Emotion Vocabularies and communication in Art

One of the strangest things I came across which has stayed with me, was one person’s description of how they feel about Enya’s music. They said they like her music a lot, but that they feel that it lacks emotion. To me that was the strangest thing to read, because I feel the complete opposite about her music. Her music is calm and pleasant, but the heart of that quietness, the slow-ripples-in-a-pond-like style lies a very deep emotion. I think it can be easily noticed when one compares her calm music with calm “elevator type” music. But it led me to think of a more general truth: The nature of the communication of art and its objectivity.

Art can obviously be experienced differently by different people.

The same works in paintings. An artist could paint an abandoned alley in golden daylight, think they captured that feeling of solitary glow perfectly, that feeling of slow sunlight shining quietly on the world in hidden corners, but someone else looks at the same painting and sees only the alley. They might sum up the painting by saying: “Oh, isn’t this the corner of 5th and Main? I think I know this alley!”.

However, and here is the important part: A different person with the right “emotional vocabulary” will see the meaning of the piece in the same way the artist thought of it instantly. It will be as obvious to them as to the one who created it. And the clues will all be there in the piece, too; the emphasis; not on the structure or the concrete details of the street, but rather on the interaction of light with the objects in the scene.

But an artist simply cannot create anything that will automatically impose its meaning on an observer. Such a thing is unobtainable.

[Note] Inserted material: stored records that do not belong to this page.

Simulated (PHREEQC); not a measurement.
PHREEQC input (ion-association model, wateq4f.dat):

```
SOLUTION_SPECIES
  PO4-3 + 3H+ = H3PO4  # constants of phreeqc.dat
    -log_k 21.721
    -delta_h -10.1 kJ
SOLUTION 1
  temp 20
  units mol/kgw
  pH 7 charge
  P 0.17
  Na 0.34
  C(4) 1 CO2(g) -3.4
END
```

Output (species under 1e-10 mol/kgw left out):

Art speaks a language whose meaning can only be understood by having the complete emotional vocabulary. The meaning is there, but it has to be decoded by having the right “dictionary”. To a large degree I think all people have a lot in common in terms of their “dictionaries”, but they also have huge differences depending on their personality, life experiences and associations.
I also believe these different “dictionaries” can be explained and shown, to some degree, and that eventually, through differentiation from other artworks, someone can be made to see the essence of an artwork in a more precise, nuanced way. And I realize that this also applies to me regarding artworks I don’t immediately relate to or understand.